During the summer of 1957, I spent two weeks at a 4-H camp on Long Island. It was almost the two most miserable weeks of my life. I was more than homesick. I was so unhappy, I think I became catatonic. And what made it so terrible is that I was allowed to remain so upset and fall into a condition which is clearly visible in this photo. When my parents visited me after the first week, they were appalled at how I looked. I had lost a great deal of weight and for some reason my hair was cut so short. And I stunk. Somebody had neglected to show me where the showers were. I had not eaten and my parents brought me chocolate milk that was so good that when I close my eyes today I can still taste the gooey rich sweetness. And they fed me the first meal I was able to eat in almost five days.

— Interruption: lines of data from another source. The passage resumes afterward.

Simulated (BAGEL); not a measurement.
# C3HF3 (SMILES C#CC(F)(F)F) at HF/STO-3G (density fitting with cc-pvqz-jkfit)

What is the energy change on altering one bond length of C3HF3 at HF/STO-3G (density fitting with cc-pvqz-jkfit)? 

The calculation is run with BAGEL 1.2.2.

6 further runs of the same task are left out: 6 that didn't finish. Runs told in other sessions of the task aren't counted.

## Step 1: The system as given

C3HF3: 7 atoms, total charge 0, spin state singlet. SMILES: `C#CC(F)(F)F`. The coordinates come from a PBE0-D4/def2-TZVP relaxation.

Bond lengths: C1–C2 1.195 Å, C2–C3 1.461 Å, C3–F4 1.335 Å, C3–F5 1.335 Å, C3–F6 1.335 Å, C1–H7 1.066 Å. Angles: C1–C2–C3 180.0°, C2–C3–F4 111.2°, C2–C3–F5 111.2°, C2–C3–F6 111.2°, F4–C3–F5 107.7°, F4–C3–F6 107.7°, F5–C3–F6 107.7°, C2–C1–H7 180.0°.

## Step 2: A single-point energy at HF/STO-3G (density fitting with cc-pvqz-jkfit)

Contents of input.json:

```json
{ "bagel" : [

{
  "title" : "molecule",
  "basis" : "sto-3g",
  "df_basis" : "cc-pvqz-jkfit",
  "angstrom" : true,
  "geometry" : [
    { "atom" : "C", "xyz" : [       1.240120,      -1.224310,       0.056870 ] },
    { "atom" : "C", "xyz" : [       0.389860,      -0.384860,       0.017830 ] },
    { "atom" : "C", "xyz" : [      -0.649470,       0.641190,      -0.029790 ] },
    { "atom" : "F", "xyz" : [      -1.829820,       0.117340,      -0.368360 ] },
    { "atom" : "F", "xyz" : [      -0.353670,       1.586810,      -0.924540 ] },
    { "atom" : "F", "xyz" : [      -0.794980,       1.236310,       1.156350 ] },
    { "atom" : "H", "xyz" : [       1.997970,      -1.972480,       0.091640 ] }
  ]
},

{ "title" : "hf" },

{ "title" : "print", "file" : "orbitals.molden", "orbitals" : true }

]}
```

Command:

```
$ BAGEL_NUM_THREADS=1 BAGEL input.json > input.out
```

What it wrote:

The camp provided good meals. But, I had lost my apetite. The first dinner there was Swedish meatballs, and I can still recall biting into one of those meatballs and pulling out a long piece of hair from my mouth. Then when we had a night picnic, some counselor loaded up my paper plate with fried chicken and corn and the weight of it made me drop it and after they all laughed, nobody gave me a refill.
For some reason, all the other girls went to activities in the afternoons. They even went swimming. I had not signed up for anything so I was left alone in the cabin to cry. I mean sob. I wrote my mother a letter and ordered her to pick me up and get me the hell out of there. Then, a few hours after I put it in the mailbox, I trekked down the hill to retrieve it. I didn't want to upset my mother. But, when my parents visited, the sight of me upset them plenty.
I recall waking up early one morning and I was sharing my bed with a grasshopper. The girl next to me laughed. The girls had short-sheeted my bed the night before and I guess the grasshopper was the prank's dessert. Look at this picture. My sister puts on a cheerful face. Sure, she was not attending that camp.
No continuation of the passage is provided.